Wave Intensity: Videos & Practice Problems

In the study of wave mechanics, understanding wave intensity is crucial as it relates to the energy a wave transmits over a specific distance. Waves can be classified into one-dimensional, two-dimensional, and three-dimensional types based on their propagation. One-dimensional waves, such as those moving along a string, carry energy in a straight line from point A to point B. In contrast, two-dimensional waves, like ripples on a pond, spread outwards in a plane, while three-dimensional waves, such as sound waves from a loudspeaker, radiate energy in all directions.
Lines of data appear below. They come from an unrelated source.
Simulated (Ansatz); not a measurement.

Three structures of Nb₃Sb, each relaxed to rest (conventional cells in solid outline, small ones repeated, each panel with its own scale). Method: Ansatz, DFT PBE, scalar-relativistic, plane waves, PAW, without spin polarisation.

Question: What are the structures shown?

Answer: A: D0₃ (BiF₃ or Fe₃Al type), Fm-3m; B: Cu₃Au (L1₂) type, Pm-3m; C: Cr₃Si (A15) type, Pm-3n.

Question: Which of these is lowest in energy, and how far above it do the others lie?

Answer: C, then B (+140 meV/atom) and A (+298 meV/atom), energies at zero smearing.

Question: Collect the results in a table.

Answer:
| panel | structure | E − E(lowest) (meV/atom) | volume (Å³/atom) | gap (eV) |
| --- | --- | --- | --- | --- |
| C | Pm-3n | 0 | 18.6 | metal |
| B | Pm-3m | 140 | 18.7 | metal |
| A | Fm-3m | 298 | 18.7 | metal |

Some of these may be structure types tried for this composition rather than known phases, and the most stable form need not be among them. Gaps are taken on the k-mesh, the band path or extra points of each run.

Wave intensity is defined as the amount of energy per unit time (power) distributed over a surface area. The formula for wave intensity (I) can be expressed as:

I = \frac{P}{A}

where P is the power of the wave and A is the surface area over which the energy is spread. For three-dimensional waves, the surface area is represented by the formula for the surface area of a sphere, which is:

A = 4\pi r^2

Here, r is the distance from the source of the wave. Therefore, the intensity of a three-dimensional wave can be calculated using the equation:

I = \frac{P}{4\pi r^2}

The units for wave intensity are watts per meter squared (W/m²).

For example, if a loudspeaker produces 500 watts of power, and we want to find the wave intensity at a distance of 10 meters from the source, we can substitute the values into the intensity formula:

I = \frac{500}{4\pi (10)^2}

Calculating this gives:

I = \frac{500}{4\pi \cdot 100} = \frac{500}{400\pi} \approx 0.4 \text{ W/m}^2

This example illustrates how wave intensity decreases with distance due to the spreading of energy over a larger surface area. Understanding these concepts is essential for analyzing wave behavior in various physical contexts.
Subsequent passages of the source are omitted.